Revisiting Kathmandu workshop to conserve, develop monument zones

A file photo of Patan Durbar Square, the UNESCO world Heritage Site.
A file photo of Patan Durbar Square, the UNESCO world Heritage Site.

KATHMANDU, Nepal – An international meeting on the theme “Revisiting Kathmandu” is being organized in Kathmandu to conserve and maintain the monument zones included in the UNESCO world heritage list.

Organizers say, the symposium aimed at plans on maintaining the heritage sites so that modern development of these areas continues along with their conservation.

The five day-long international symposium started from Monday is being organized in joint initiatives of the UNESCO office in Kathmandu and the Nepal chapter of the International Council on Monuments and Sites (ICOMOS), with the support of Kathmandu Metropolitan City (KMC), the Pashupati Area Development Trust (PADT) and the Department of Archeology (DoA).

According to the organizers, they have planned and organizing the symposium in the four monument zones of Kathmandu Valley.
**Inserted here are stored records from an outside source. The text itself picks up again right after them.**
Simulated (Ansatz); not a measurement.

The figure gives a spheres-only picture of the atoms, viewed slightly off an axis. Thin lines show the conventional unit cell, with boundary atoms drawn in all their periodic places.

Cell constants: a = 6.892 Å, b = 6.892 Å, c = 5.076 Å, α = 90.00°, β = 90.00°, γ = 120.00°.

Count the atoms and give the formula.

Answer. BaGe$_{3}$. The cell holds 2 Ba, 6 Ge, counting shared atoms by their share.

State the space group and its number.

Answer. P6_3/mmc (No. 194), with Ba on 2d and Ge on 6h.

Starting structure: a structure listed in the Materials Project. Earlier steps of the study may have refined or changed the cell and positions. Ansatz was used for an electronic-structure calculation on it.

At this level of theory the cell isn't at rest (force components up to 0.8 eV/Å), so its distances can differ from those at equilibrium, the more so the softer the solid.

While an event has been organized at Patan Durbar Square on November 26, the programme is scheduled at Pashupati on the 27th, Bhaktapur on the 28th and Hanuman Dhoka on the 29th.

45 experts and 110 representatives from 22 countries have been gathered to discuss conservation of the historic sites without losing their intrinsic character and value.

Every day of the symposium will be devoted to a specific theme, namely authenticity, community, management and disaster risk management, and there will be site visits and poster presentations in the evenings, organizers say.

“The new concept of heritage covers more than just monuments. It includes complex urban spaces where people live, work, worship and celebrate festivals. As values and aspirations of society change, the approach to urban conservation must adapt and respond to this change”, said Axel Plathe, UNESCO representative to Nepal, in a press release issued from the UNESCO office here.

To date, Nepal has 10 heritage sites enlisted in the World Heritage Site list out of which eight are cultural and two natural. Two natural sites include -Sagarmatha National Park and Chitwan National Park. Out of eight remaining, four are religious sites that include -Pashupatinath, Changu Narayan, Swayambhunath Stupa, Boudhanath Stupa and Lumbini, while three durbar areas include Kathmandu, Bhaktapur and Patan Durbar Square.

Among the ten such sites seven lies within the capital valley that include the Durbar Squares of Hanuman Dhoka (Kathmandu), Patan and Bhaktapur, the Buddhist stupas of Swayambhu and Bauddhanath, and the Hindu temples of Pashupatinath and Changu Narayan.

More than 15 other ancient, natural and cultural sites are in the tentative list of the UNESCO for their incorporation in the World Heritage Site List. And the government is planning to include at least two among them in the list for now.

There are 125 different groups and ethnic communities with some 120 languages across the country, according to the Ministry of Culture, Tourism and Civil Aviation. They have their own unique tradition and culture, including living intangible cultures.

However, culture experts are worried on the sorry state of heritage sites and cultures in the country due to rapid urbanization, modern lifestyle and apathy of the concerned towards the preservation of culture.